Today on CNN’s Reliable Sources hosted by Brian Stelter, sports announcer, Jack Whitaker, joined Brian to talk about the mystery of the missing footage from the historic Super Bowl I, what that game was like, and how sports journalism has changed since then. Reliable Sources airs Sundays, 11 a.m. to noon (ET).
Full transcript after the jump.
STELTER: I mentioned Jack Whitaker a moment ago. He's a legend among sports announcers. He's covered all the great sporting events of our time, from the Olympics to the world Cup. He was there on the sidelines for Super Bowl I calling the plays for CBS.
STELTER: Jack, thanks so much for joining me.
JACK WHITAKER, SPORTSCASTER: You're quite welcome. Welcome to Super Bowl weekend.
STELTER: That's right. That's right. We're less than eight hours away at this point.
When you were on the sidelines that day, did you ever expect Super Bowl to become what it is today? We're expecting over 110 million people to be tuning in tonight.
WHITAKER: No. We thought it was going to be a very important game, the cap of the season to crown a real champion. And we never dreamed it would turn into what it has today, which is just a big social event.
STELTER: Right, as much for the ads as for the game itself.
WHITAKER: Well, that's it.
I think you could really describe the Super Bowl today as being too exhausted teams playing second fiddle to a half-time show and the TV commercials.
STELTER: So it's been so many years now. Do you have any recording, any record of that first broadcast?
WHITAKER: No. No, I don't, nothing at all. All I have is what's in my memory.
STELTER: There's no real tape that can be watched, none that anybody has, except for one private owner who is anonymous. That is wild to me. How could that have happened?
WHITAKER: Well, I don't know.
We didn't have much people who were interested in the history of our industry in those days. We lost a lot of important tapes and recordings of important events. I think that's been corrected now, thank goodness.
STELTER: For you as the broadcaster, what was the scariest moment of the game?
WHITAKER: Well, for me, it was the beginning of the second half. Ray Scott did the play by play on the first half and I did the second half.
So the second half kickoff goes, the ball gets into the end zone. All of a sudden, the whistles blow and play stops. And I look down. There's no flag. I can't see anything. I looked over to Frank Gifford. He gave me his, "I don't know."
What it was, NBC was still in commercial and they missed the kickoff.
STELTER: Oh, geez.
WHITAKER: So, they did the kickoff a second time.
STELTER: Yes. That's one of the strange things about the first Super Bowl. Both NBC and CBS televised it. How did that come about?
WHITAKER: Well, NBC had televised the AFL games and CBS had done the NFL games, so who was going to do the Super Bowl? So, Pete Rozelle, in his infinite wisdom, said both - both networks will do them.
STELTER: And you were on CBS, along with Frank Gifford. You were doing the CBS broadcast. There was a pretty wild rivalry between NBC's and CBS' teams, right?
WHITAKER: Yes. Oh, yes.
And that got as much print as the two teams did leading up to the game. And that was the beginning of a part of the Super Bowl. There's always a backstory that's almost as big as the game.

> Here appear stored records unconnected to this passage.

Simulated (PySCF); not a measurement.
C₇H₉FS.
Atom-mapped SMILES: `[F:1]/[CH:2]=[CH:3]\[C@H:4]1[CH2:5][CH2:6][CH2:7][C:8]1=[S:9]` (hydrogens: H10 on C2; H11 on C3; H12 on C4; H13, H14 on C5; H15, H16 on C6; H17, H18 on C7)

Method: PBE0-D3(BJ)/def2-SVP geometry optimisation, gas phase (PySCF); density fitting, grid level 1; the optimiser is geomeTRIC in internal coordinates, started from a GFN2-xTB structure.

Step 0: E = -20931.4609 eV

STELTER: So what do you remember about the telecast? Where were you in the stadium? And what was it like to be broadcasting to so many millions of people?
WHITAKER: Well, it was kind of scary, yes. It always is.
But you have to be a little scared to be any good. And I think after the - that incident in the beginning of the second half, things calmed down for me and we were OK.
STELTER: Do you think, over time, over the decades, journalists have changed the way they cover sports in an important way? And you worked for both ABC News and ABC Sports in the 1980s. Have you seen a real change in how journalists approach this topic?
WHITAKER: Yes, I think so.
Again, I think it's because of the culture change. Some people ask questions that we would never ask. Or let me put it this way. They ask questions in a manner in which we would never ask a question.
STELTER: Tell me what you mean. What's the difference?
WHITAKER: And, well, they just get right down to it and get kind of rude sometimes.
And, I know it's good journalism to ask the tough questions, but there's a good way to ask a tough question.
STELTER: When you see a scandal or a perceived scandal like Deflategate dominating the press, do you roll your eyes at that, or do you think that is an important story?
WHITAKER: Well, you're supposed to report what's happening.
And sometimes they overdo it, like I think this inflation story has been overdone. But I think generally they do a better job today than we did back then.
STELTER: You covered so many different sporting events. Where does the Super Bowl rank for you?
WHITAKER: It's important because I did the first one.
Secretariat's Belmont was much more important, or just as important, and many other things I have done over the years. And certainly the other Super Bowls I did, I did about 12 of them, I guess, none of them kind of measure up. The first one does because it was the first.
STELTER: Jack Whitaker, thanks so much for being here. Great talking with you.
WHITAKER: Thank you very much. It was great talking to you. Brought back a lot of memories.